Best Practices for Working with AI Agents: A Verification-Driven Approach

Working effectively with AI agents requires a fundamental shift in how we approach development. While AI can generate vast amounts of code instantly, the primary challenge is no longer authorship, but verification. Modern software engineering with AI is less about crafting the "perfect prompt" and more about maintaining a disciplined, step-by-step process.

Here is a comprehensive guide on how to optimally interact with AI agents, supported by real-world examples.

1. The Mindset Shift: Engineering Over Prompting

In the AI era, your core value shifts from typing speed to three essential competencies: Problem Definition, Decomposition, and Verification.

• You are the Architect, AI is the Typist: You are entirely responsible for the logic, security, and data flow.
• Avoid the "One-Shot Trap": A common beginner mistake is the "5-second high"—asking the AI to generate a complete application from a single sentence. This creates a massive technical debt of understanding. If you cannot verify the output, you do not own the code, making it a liability rather than an asset.

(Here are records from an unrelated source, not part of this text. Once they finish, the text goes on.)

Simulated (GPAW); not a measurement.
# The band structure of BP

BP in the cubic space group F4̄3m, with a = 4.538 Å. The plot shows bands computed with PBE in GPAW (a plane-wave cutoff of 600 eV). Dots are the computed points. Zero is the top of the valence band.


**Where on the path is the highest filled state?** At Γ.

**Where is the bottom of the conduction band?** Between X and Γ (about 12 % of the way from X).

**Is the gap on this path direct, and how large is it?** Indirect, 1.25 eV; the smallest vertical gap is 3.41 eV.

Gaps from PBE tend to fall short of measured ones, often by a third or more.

2. Precise vs. Imprecise: The Power of Constraints

Your prompts must be highly precise when it comes to rules, constraints, and edge cases. Ambiguity is the enemy of secure AI-generated code.

• Example: The Server-Side Cart Calculator If you simply ask an AI to "build a shopping cart," you risk getting vulnerable client-side logic where a user could manipulate prices. Instead, you must define a strict trust boundary where the server is the single source of truth. A precise prompt establishes rigid constraints:
  • Ignore Client Prices: Explicitly state to never accept a price sent from the browser.
  • Validation Constraints: Define mathematical rules, such as $Quantity \ge 1$ and $Tax/Discount \ge 0$.
  • Order of Operations: Mandate that discounts must be applied before calculating tax.
  • Precision: Require the system to round money to 2 decimal places (or use integers/cents to avoid floating-point errors).

3. Short vs. Long Prompts: The Iterative Workflow

Instead of writing one massive prompt, the most effective strategy is iterative prompting. Start with a structured, medium-length prompt to define the goal and constraints, then transition to short, highly focused commands to build and refine the output incrementally.

• Example: Rapid UI Iteration via Short Prompts During the development of a real-time events dashboard, a developer used extremely short prompts to polish the UI once the foundational context was established by the AI.
  • The developer prompted: "make the bar chart smaller and horizontal. different colors for channels. randomly assigned.".
  • Because the AI already understood the established architecture, this short prompt was enough for the agent to formulate a highly detailed implementation plan—creating a compact horizontal layout and using a deterministic hash-to-color function so that channels kept a stable pseudo-random color across page reloads.
  • The developer then followed up with rapid micro-prompts like "increase font contrast of labels of bar chart" and "the colors of the background and the overlays do not match the dark". The AI executed these perfectly by tuning CSS overlay tokens and applying theme-aware colors.

4. The 7-Step Verification Loop: Trust but Verify

Never assume the agent's first output is flawless. You must treat AI-generated code like code from a stranger—useful, but untrusted until proven by tests. Fundamentals matter more than ever: security, data flow, and edge-case thinking are your primary tools.

To ensure quality and maintain control, adopt this repeatable 7-Step Iterative Loop:

1. Define the Goal: State the objective in one clear sentence.
2. Establish Rules: List the non-negotiable technical constraints (what must be true).
3. Provide Examples: Define the exact expected Input $\rightarrow$ Output mappings.
4. Identify Edge Cases: List "weird" or bad situations the system needs to handle.
5. Request a "Small Piece": Ask for a specific function or logic gate, not the whole system.
6. Demand Tests: Require the AI to provide runnable assertions to prove its logic.
7. Iterate: Treat failing tests as data. Use them as a "flashlight" to refine your next prompt and fix ambiguities in your rules.

• Example: Actively Verifying System Logic Verification isn't just about automated tests; it's also about actively questioning the AI's architectural decisions. When the AI added data filters to a dashboard's charts, the developer didn't just accept the code. They verified the logic by asking: "how do the filters work? do they filter visible data or data on the server?". Only after the AI confirmed that the filters were applied securely on the server side via SQL query parameters, did the developer instruct the AI to solidify this architecture: "document the changes do you?", ensuring the verified logic was permanently recorded in the project's README.